By: Insight Crime
February 20, 2024
A former premier of the British Virgin Islands has been convicted on drug trafficking charges in the United States, highlighting how systemic corruption makes the strategically located island territory a formidable cocaine trafficking hub.
On February 8, a jury in the Southern District of Florida found Andrew Fahie, premier of the British Virgin Islands (BVI) from 2019 to 2022, guilty of drug trafficking and money laundering, according to court records.
“The Government and people of the Virgin Islands respect the role of the court in the administration of justice,” the Virgin Islands Government said in a press release.

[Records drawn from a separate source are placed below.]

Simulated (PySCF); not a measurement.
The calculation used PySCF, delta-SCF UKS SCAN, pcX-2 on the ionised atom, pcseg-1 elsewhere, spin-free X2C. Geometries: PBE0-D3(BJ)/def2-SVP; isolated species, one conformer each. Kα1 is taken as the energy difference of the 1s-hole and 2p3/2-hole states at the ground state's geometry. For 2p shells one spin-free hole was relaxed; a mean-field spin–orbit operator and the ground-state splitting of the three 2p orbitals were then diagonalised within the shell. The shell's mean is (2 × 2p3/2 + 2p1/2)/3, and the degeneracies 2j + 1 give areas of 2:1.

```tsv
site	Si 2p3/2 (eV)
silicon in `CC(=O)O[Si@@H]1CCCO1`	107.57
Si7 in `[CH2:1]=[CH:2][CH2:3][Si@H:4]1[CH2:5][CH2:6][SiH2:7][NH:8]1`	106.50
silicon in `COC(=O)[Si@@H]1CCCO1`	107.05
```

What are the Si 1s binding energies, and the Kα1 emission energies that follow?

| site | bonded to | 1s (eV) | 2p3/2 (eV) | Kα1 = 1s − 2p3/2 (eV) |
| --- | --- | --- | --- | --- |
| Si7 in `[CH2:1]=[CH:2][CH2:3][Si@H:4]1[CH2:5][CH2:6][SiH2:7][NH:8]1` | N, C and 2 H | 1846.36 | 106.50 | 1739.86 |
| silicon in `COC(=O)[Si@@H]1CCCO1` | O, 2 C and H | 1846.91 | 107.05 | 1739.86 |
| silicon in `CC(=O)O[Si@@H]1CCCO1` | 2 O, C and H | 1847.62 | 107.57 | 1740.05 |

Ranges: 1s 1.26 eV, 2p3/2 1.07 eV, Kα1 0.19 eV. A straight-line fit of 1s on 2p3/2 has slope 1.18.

Fahie was arrested in April 2022 along with the head of the BVI port authority, Oleanvine Maynard, following a US Drug Enforcement Administration (DEA) sting operation involving a confidential informant dubbed “Roberto Quintero,” who posed as a Sinaloa Cartel drug trafficker.
In subsequent meetings between the informant, Fahie, and Oleanvine, the officials agreed to provide protection for a series of 3-ton cocaine shipments trafficked through the British Virgin Islands and on to Puerto Rico, according to a DEA affidavit. From there, the drugs would be shipped to Miami and New York.
Quintero and Fahie also discussed setting up shipments of low quality cocaine that would be seized by authorities in the British Virgin Islands. This would make it seem like Fahie was taking active steps against drug trafficking, the affidavit highlighted.
Fahie is scheduled to be sentenced in April and faces up to life in prison. Both the United Kingdom’s National Crime Agency and the DEA declined InSight Crime’s request for comment on the case.
The former BVI premier joins former Panamanian President Manuel Noriega as the only other head of government in Latin America and the Caribbean to have been convicted in the United States for drug trafficking. However, former Honduras President Juan Orlando Hernández will stand trial for drug trafficking starting February 20. Prosecutors have accused him of receiving millions of dollars in bribes in exchange for protecting a vast cocaine trafficking network.
InSight Crime Analysis
Fahie’s case exemplifies how high-level corruption makes the tiny British Virgin Islands – with a population of only about 30,000 people – an outsized player in the international cocaine trade.
“Almost everywhere, the principles of good governance, such as openness, transparency, and the rule of law, are ignored,” according to an April 2022 inquiry by the British government into the local BVI government, which was released just one day after Fahie’s arrest.
Securing political influence in the British Virgin Islands is important for organized crime due to the nation’s strategic geography. The islands lie just miles from US territory in the US Virgin Islands and close to major cocaine transshipment points like Puerto Rico and the Dominican Republic.
In 2022, the year Fahie was arrested, Police Commissioner Mark Collins said authorities seized 11 tons of cocaine. This was more than the amounts seized that year by Honduras (7.1) and Guatemala (5.9), both prominent transshipment points in their own right.
Even in Fahie’s absence, recent seizures suggest traffickers still see the island territory as a useful transshipment point. In July 2023, authorities intercepted 2 tons of cocaine in Anguillan waters that they believed were headed towards the neighboring British Virgin Islands. Other major seizures included that of a cocaine-laden airplane in August and a 1.2-ton seizure in the Caribbean Sea the following month.
The Royal Virgin Islands Police Force did not respond to InSight Crime’s request for comment on the continuing seizures and seizure data.
But while location plays a role, the corruption unmasked during Fahie’s trial likely continues to facilitate drug trafficking through the islands. In January 2024, former governor John Rankin highlighted how progress on anti-corruption and good governance commitments had “significantly stalled,” which could pave the way for corrupt officials to continue moving cocaine through the islands.